Play-Based Learning: What is it and Why it Matters?

January 19, 2018

Play-Based Learning: What is it and Why it Matters?

Children are regarded as active learners while the teachers are the planners, supporters and facilitators of learning. One crucial aspect of learning is play. As a physically active activity, play leads to the development of all types of motor skills. Play also promotes the health and well-being of a child. But there is more to play than these already well-appreciated benefits, especially when integrated into learning.

What is play and what makes play-based learning important?

 

Play-based learning defined

Early Years Learning Framework defines play-based learning as “a context for learning through which children organize and make sense of their social worlds, as they actively engage with people, objects and representations.”

Although there is no concrete definition of play in pedagogical context, specific characteristics describe learning through play.

Active

This activity basically involves physical and verbal activities as well as mental engagement. Some of the basis of participation may include materials (props), people, ideas and environment.

Voluntary

It must be freely chosen. In a classroom setting, the activity is encouraged and supported, inviting or prompting the students to do it.

Pleasurable

The activity must be enjoyable. While there may be challenges, fears and frustrations involved, enjoyment is a crucial feature.

Symbolic

It has a what-if quality; the activity involves pretend. It may have a meaning not often evident to the teacher or other observers.

Process-oriented

The activity is a means unto itself. It means there may not be a goal or end in sight. The teacher may or may not be involved in the activity.

Self-motivating

The teachers and students themselves may regard the activity as an own reward.

 

How important play-based learning is

In a world that the children themselves create and nourish to support learning, play is at the front and center of brain development. There are dispositions for learning that may occur in isolation or interplaying such as curiosity, openness, creativity, concentration, resilience and optimism.

Studies show that:

  • Play helps build a better brain
  • Play provides an avenue for active exploration that stimulates and strengthens brain pathways
  • Play increases the flexibility of the brain
  • Play improves the potential for learning later in life
  • Play fosters creativity and imagination
  • Play supports pre-literacy skills
  • Play encourages communication and language skills
  • Play does not only allow children to explore, but also identify and negotiate
  • Play also allows children to take risks and resolve conflicts
  • Play leads to the development of language and memory skills
  • Play leads to the ability to building meaningful relationships
  • Children who engage in active play are able to regulate their behaviors
  • Children who engage in active play have increased feelings of success
  • Play leads to the development of social competence among children
  • Play leads to optimism as the child make own choices
  • Play leads to the development of sense of empathy as the child begins to understand other people's points of view
  • Play can be a stress-reliever when the day becomes too much for the kids to take

Put simply, play and learning are not dichotomous. And play doesn't exist in a vacuum. Children make sense of the world in a very different way. Thus, there is a need to engage all the senses, manipulate materials, engage with peers and work through their thoughts and feelings to better understand the world they're in.

 

How to foster play-based learning

There are several ways to implementing play-based learning.

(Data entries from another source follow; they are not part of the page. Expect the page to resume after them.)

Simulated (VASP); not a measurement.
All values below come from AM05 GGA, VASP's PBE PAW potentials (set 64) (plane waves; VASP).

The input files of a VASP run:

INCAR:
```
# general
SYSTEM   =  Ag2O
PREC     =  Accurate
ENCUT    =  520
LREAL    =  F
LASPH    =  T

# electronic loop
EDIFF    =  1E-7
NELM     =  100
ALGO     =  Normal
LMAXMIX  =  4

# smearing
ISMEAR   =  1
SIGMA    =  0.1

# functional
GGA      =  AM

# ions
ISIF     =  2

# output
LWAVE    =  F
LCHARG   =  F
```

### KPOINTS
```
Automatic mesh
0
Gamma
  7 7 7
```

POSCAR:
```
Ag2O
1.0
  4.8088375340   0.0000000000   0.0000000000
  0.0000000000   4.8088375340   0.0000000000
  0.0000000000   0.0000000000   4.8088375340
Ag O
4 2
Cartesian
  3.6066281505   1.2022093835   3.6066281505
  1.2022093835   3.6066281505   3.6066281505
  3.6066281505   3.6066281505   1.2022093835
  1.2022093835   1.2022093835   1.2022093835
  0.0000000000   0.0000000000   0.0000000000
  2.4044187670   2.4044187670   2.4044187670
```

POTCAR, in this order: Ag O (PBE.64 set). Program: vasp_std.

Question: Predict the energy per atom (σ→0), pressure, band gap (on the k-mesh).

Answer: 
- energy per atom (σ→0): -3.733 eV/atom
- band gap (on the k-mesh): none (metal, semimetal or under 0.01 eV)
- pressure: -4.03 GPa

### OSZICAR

1) A daily schedule inclusive of active indoor or outdoor play

2) Integration of creative expressions, movements or music in lecture

3) A well-planned classroom with fun and educational materials (toys and other props)

Above are just the structured and planned ways of play-based learning. There can be detailed instructions to follow – from cutting strings to drawing flowers and building lego blocks. However, it can still be spontaneous wherein you let the students group together, pick the toys they want and engage from there.

While at it, there are guide questions that may help the teacher in determining whether she is on the right path when it comes to play-based learning.

  • Is it child-centered?
  • Are there enough activities or opportunities for play indoor/outdoor?
  • Can they use the materials provided to discover, engage and grow?
  • Can they use the materials purposefully?
  • Will the activities confuse or frustrate them?
  • Is the setting inviting?
  • Will I be able to build or follow through their passion for learning?

On a side note, the teacher needs to facilitate or observe the activity carefully particularly the unstructured activities. Some plays are not inclusive at all, and thereby could be harmful to other children excluded in the activity. The failure to develop feelings of connectedness may lead to disengagement in learning.

With that said, play can be considered the cornerstone of learning. Play is the language and currency of children. It's geared to their developmental levels. It is in tune with their learning needs. Hence, it builds the foundation for conceptual learning. If at all, it should be integrated into the curriculum, supported by every teacher and encouraged in every classroom.